June 3, 2005
Misadventures on the land higher than usual
SARA MINOGUE
The first part of 2005 has been one of the busier years for Iqaluit's search
and rescue group, says Jimmy Akavak, the RCMP search and rescue spokesperson.
Akavak was also out on the ice this past weekend. At this time of year, he
says, "if there's a crack behind you, it will more than likely be coming
off."
Two weeks ago, four women were rescued on Monday after they didn't show up
to work that morning.
The women were camping at a cabin and ran out of fuel to get home after driving
around Frobisher's Farthest in foggy weather on Sunday and getting disoriented.
They made it back to their cabin and waited for help. Searchers found them by
noon after checking out two places the women usually visited.
This month, another Iqaluit man found himself underneath his skidoo when he
went through the water just past the breakwater.

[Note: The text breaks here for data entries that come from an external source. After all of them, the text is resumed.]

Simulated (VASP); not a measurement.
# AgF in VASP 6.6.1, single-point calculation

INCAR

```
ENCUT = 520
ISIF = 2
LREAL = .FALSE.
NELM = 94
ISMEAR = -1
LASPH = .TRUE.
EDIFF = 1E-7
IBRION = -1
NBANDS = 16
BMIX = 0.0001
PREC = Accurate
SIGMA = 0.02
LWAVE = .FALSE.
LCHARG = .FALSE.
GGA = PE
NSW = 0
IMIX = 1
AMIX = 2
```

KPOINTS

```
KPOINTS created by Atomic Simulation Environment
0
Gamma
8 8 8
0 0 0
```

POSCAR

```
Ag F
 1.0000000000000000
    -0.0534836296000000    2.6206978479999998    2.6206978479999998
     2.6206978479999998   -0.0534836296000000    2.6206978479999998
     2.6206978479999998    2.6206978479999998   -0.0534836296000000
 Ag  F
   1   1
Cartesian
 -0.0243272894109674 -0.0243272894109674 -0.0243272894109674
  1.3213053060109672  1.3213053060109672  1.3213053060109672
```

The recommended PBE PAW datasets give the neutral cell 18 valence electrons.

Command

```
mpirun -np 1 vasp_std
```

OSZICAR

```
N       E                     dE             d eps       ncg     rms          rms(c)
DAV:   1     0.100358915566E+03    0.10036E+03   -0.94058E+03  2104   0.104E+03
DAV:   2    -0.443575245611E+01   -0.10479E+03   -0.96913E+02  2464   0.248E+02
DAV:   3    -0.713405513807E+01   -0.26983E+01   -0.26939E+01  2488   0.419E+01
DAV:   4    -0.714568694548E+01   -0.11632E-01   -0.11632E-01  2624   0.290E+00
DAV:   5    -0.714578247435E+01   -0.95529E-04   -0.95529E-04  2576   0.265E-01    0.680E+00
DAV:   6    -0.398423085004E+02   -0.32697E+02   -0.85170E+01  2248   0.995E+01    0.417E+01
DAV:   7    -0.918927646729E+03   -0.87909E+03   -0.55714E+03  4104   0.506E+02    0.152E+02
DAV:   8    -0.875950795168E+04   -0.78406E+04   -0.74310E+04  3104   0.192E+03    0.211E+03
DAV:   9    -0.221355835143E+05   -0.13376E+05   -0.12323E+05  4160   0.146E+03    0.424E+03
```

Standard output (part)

On May long weekend, John Vander Velde and three others spent an extra night
at a cabin in Ward Inlet after finding they couldn't cross a lake that had been
frozen solid just two days earlier.
That group had three GPS receivers and two satellite phones. Instead of fighting
through ice and slush, they used the phone to charter a helicopter to bring
them back to town, and left their snowmobiles behind for the summer.
Vander Velde's advice to anyone going out on the land is to plan for an extra
few days, tell people where you're going and take a satellite phone and GPS,
or even a cell phone.
His traveling companion also reminds anyone with a GPS to drop by the wildlife
officer to upload the coordinates of the cabins around Iqaluit.